A fourth approach is to piggyback value-added services onto
free content. This is what bands are doing when they give away music in hopes
of increasing concert ticket sales. Software companies do the same when they
give away software and charge for technical support or consulting. Reality
Sandwich does this by offering teleseminars and retreats. While this is a valid
strategy, I think in the case of Reality Sandwich the value lies more in its
synergy with the site's mission and purpose than with any financial
contribution, since it is hard to make significant amounts of money from such events.
Moreover, teleseminars, online classes, and so forth suffer from the same
dilemma of making people pay for something that has a zero marginal cost.
Unless there is one-on-one interaction happening, it doesn't matter how many
people are listening. It is a broadcast model, and the production cost is the
same whether one person or a hundred are listening.

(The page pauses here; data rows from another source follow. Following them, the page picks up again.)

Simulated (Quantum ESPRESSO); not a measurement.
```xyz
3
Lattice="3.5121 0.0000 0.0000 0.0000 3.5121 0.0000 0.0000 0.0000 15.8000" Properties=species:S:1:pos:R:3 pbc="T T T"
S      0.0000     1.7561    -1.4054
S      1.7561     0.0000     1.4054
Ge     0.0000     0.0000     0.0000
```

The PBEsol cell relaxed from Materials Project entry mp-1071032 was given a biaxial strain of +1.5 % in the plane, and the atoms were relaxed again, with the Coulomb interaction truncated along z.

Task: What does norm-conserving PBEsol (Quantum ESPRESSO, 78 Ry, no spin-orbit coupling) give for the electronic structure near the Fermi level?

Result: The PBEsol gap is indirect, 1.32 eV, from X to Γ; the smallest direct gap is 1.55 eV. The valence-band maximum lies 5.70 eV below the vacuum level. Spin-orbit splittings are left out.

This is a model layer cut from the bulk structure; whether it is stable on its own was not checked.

That leaves voluntary donations — the model of the gift —
which I believe is the only model for digital content that is viable in the
long run. Reality Sandwich is moving in that direction with the
pay-what-you-like subscription to the Evolver Social Movement. The gift model
is quite natural for digital content. In the age of paper, vinyl, and other
physical media that demanded physical distribution and incurred significant
unit costs, it was both possible and to some extent justifiable to charge money
for cultural creations. But today, the medium has nearly dematerialized, and
the unit cost to deliver digital content has dropped to nearly zero. This dematerialization
means that no depletion is incurred by giving something away. No matter how
many copies of my book or recordings people download from my website, my store
of them is not depleted thereby. Supply is infinite; therefore, according to
the law of supply and demand, the natural price point is zero.
What, then, shall induce me to produce such content in the
first place? It is the same thing that motivates Reality Sandwich's creators
and the creators of innumerable other websites that are contributing to the
Great Turning that is underway today. It is the desire to give of our gifts in
order to create a more beautiful world. While this website's creators may have
had notions of launching a successful media enterprise, and may have
incorporated those notions into various business plans to seek investment, I
think their true motivation was that they wanted to give something new and
important to the world. Such is the motivation of any true artist, and when a
person betrays his art and subordinates it to the goal of pecuniary gain, the
result is an obvious sellout. It is time for this website's creators to fully
embrace the gift paradigm, for it is aligned with the true spirit behind what
they have created. Part of this embrace would be to release all of the
Backstage content to all readers. Another part would be, in addressing
investors, to say, "The purpose of this enterprise is to contribute to the
evolution of the human species. You will receive no financial return on your
investment, but we promise to treat your contribution as sacred."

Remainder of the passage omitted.